There are many wonderful words that start with W, and I’ve had so much trouble deciding which one to go with that this post is now several days late – but, better late than never right?
Initially, I was going to go with Whānau, which is a really important concept of family and the ways in which we interact, the interweaving of generations – and these days, for me at least, the flexibility of the family unit. This lead me to think about Whanaungatanga, which is also about family, but those connections you make through experience and commonalities, the bonds which strengthen us as individuals and as a community. Which led on to thinking about Whakapapa, our histories, and another way to express connections and claim identity.
All of this, in some respect, ties in with what I hope I’m building with the Kotahi Bay series. It’s what I am also working at building in my every day life – a tribe, a sense of belonging, surrounding myself with people who help me to be more ‘me’, who give me strength and challenge me and whose support I feel even when they aren’t right next to me.
I was lying in bed last night thinking about my series. Thinking about how the majority of the demi-gods in the books are female. Which is interesting, because the large majority of Maori gods are actually male – all of the children of Rangi and Papa were sons. I was thinking about how so much knowledge of the gods and Maori religion is lost and that all the research I do leaves me wanting more.

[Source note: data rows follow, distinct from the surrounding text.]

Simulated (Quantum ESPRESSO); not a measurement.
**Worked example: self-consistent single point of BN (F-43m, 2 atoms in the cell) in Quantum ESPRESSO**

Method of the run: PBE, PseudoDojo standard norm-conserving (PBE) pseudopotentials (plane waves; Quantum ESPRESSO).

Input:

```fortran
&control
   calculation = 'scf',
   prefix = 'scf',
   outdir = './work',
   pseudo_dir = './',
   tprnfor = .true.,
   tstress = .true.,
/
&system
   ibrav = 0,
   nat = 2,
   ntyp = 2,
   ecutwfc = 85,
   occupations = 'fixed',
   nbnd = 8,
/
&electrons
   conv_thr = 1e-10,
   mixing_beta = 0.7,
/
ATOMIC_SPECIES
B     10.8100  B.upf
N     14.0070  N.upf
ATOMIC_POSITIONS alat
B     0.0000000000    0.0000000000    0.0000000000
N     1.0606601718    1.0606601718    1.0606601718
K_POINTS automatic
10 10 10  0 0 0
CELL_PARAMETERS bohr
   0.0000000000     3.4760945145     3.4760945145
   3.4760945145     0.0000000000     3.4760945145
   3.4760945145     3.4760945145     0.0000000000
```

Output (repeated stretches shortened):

Which made me think of when I took my two youngest to the park by the sea the other day and it was SO very windy, and my littlest said to me ‘I can control the wind, mama!’ and the smile on their faces were just beautiful, and the way that they yearned for the wildness of the weather, the way our faces were plastered with smiles as we stood on the rocks and felt the kiss of the ocean against our skin reminded me of myself. I very clearly remember thinking that I could control the wind as a child. I remember the way I felt connected to the living world all around me, and it really hit me that THIS is what inspired my series. I’m reaching for my roots. I’m finding connections with the gods of my people. I am a female, and so it’s natural for me to want to explore what it would mean to be part of the gods, as a wahine – as a woman.
It’s funny that when I started off writing this series I didn’t think it was very personal. Gosh, I had no idea just how personal it was! Then again, maybe that was what I needed to believe in order to begin. Now I know better.